Comment by alxlaz
5 days ago
This is:
1. Not about any monopoly (in fact the word "monopoly" does not appear in the press release at all).
2. Nothing like McDonalds, whose business model is completely different from an app store's.
3. Not about Apple can do to consumers who aren't in the Apple ecosystem but about what it can do to developers who wish to sell their applications and services for Apple devices.
If you really insist on making an analogy that involves McDonalds: that's like arguing that McDonalds should not be allowed to prevent Coca-Cola from telling Coca-Cola customers that they can buy Coca-Cola in places other than McDonalds. Which, yeah, they're not allowed to.
> If you really insist on making an analogy that involves McDonalds: that's like arguing that McDonalds should not be allowed to prevent Coca-Cola from telling Coca-Cola customers that they can buy Coca-Cola in places other than McDonalds. Which, yeah, they're not allowed to.

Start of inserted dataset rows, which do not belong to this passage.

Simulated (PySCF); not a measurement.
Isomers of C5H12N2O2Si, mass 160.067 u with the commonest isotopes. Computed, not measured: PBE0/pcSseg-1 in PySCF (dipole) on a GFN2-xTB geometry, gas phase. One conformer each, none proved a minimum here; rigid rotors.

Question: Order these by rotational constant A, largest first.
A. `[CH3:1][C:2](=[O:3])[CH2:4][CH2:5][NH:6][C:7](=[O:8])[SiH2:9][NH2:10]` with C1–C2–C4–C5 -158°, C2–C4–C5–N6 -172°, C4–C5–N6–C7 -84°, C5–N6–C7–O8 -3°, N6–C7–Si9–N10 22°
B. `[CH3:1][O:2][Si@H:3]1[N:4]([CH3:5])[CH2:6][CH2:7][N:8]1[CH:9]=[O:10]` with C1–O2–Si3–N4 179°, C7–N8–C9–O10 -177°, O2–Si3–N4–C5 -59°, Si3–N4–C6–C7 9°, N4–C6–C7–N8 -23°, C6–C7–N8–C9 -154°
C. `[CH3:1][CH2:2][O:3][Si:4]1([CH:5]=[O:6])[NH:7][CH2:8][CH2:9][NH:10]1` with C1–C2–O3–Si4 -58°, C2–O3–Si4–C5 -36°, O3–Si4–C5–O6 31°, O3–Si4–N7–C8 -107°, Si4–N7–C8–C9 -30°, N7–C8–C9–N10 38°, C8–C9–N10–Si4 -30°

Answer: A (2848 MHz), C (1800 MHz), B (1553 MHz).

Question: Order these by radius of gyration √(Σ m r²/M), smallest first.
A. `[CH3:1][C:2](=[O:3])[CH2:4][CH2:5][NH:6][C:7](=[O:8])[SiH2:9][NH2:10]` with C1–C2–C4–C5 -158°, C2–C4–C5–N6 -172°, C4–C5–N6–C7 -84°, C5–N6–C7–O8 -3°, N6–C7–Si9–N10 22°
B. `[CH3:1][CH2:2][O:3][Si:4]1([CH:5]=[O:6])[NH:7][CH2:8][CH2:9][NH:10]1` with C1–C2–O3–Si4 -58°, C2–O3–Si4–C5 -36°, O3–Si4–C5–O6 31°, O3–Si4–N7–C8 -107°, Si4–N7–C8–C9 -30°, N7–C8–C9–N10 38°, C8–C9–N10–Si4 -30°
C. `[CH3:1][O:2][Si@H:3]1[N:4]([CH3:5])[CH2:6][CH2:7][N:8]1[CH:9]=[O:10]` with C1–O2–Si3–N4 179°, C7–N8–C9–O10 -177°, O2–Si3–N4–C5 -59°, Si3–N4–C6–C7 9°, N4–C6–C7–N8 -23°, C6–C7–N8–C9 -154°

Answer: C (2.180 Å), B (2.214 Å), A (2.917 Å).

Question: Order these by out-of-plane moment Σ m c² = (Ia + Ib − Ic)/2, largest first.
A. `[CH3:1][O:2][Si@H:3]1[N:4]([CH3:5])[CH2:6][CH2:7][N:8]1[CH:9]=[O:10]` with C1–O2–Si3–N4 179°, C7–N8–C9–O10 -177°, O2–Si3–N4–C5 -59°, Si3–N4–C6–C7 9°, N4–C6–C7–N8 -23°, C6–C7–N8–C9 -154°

Neither the App Stores or McDonalds have any control over what you do outside of them. That's your problem, individually and collectively.
> [the App Stores does not] any control over what you do outside of them
Well, we are talking about Apple's App Store, not just an App Store, and in that case, it's Apple. So, Apple wants to exert control over what you as an app developer do outside of the App Store. That's the problem. The fact that you think that's not happening means you know it's wrong.
No, it's within the App that is distributed on the App Store.
Plenty of companies will charge you different prices for things based on whether you get them via the App Store or their website.
Except Apple tried to exert control over that, which is exactly what they got fined for, because it's illegal.
They did the equivalent of saying to Coca Cola if you discover a customer via the App Store then we get a cut of it, which is a very normal and common arrangement, even if disagreeable.